Showing posts with label Cross stitch. Show all posts
Showing posts with label Cross stitch. Show all posts

Sunday, April 10, 2011

Some Days Are Just Better Than Others

    My counted cross stitch project is progressing. If I relied on cross stitch to be my source of income, I'd probably be a bit worried at this point, since I'm not setting any production records. However, it is diverting. When I get out my project, of course the first thing I have to do is spend a good fifteen minutes figuring out where I am and what's next.
    Like everything else in life, each foray gets a little easier. I can see more, and see more more quickly, each time. I am also little by little getting faster on the stitching itself. Oddly, I am more comfortable with the needle in my right hand. I think that's odd since I am left handed.

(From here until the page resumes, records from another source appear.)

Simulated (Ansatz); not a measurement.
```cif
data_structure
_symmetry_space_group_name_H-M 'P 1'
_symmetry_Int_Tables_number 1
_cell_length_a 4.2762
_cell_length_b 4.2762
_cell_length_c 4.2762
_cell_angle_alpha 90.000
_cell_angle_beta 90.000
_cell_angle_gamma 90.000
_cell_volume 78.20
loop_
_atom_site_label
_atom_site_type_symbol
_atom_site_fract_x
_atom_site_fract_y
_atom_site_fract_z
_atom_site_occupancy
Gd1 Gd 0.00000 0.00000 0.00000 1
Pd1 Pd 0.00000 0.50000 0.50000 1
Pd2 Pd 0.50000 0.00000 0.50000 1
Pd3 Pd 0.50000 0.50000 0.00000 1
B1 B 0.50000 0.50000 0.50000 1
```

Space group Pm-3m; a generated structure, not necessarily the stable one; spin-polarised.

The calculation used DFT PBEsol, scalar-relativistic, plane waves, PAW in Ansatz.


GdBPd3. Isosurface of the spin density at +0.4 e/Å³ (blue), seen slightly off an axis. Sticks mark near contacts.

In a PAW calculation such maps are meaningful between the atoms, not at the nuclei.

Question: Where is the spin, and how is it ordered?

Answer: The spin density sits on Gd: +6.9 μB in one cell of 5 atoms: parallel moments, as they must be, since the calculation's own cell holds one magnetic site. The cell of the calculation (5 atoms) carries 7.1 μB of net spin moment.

   I have become increasingly fascinated with the idea that work is part of the "life of the world to come" that we profess in the last line of the Nicene Creed.I think there will be plenty that needs to be done in that new world, just as I am sure that Adam and Eve had plenty to keep them busy in the Garden. But it will be stuff that makes sense, it will be things that feel good to do. 
   Working for money, especially when money becomes the only measure of the morality of the work, creates a tension that saps the beauty from work.
   What if everybody pitched in and got done what needed to be done today?  I understand that in hunter-gatherer cultures that we consider "primitive," the daily work of the community takes up about 20% of the day, and the rest of the time is given over to enjoying life. We all could be done with work by lunch time if we did only the right stuff, and if we could have a couple of other people to help us out. If everyday was Take a Friend to Work Day, everybody would have a job. Then, after lunch, we could do cross stitch, or play baseball or write a book. I really think that's the way God intends the world to come to be run.
    I watched our family yesterday trying to live out that kind of  plan on earth -- you know, the way it might be done in heaven. We were one and all busy with the various tasks that make the household go. Everyone was pleasant, everyone did what they could and what was needed. Then Lillian went off to friend's house, John and Alex immersed themselves in gaming on the computer, Sand did some writing, and I picked up the cross stitch. Then later, John went to the store, and brought back a raspberry bundt cake...for me.
   God (and life) is good.
 

Wednesday, March 23, 2011

A Stitch in Time

I have started a cross stitch project. A picture of what it will someday look like is just to the left. Sand introduced me to cross stitch years and years ago. I don't remember the circumstances of why she might have done that. I did one little piece, and recall being reasonable pleased with the process, but not pleased enough apparently to try it again. Of course that was back in the day, as they say. I was working long hours and didn't feel any need to find a pastime.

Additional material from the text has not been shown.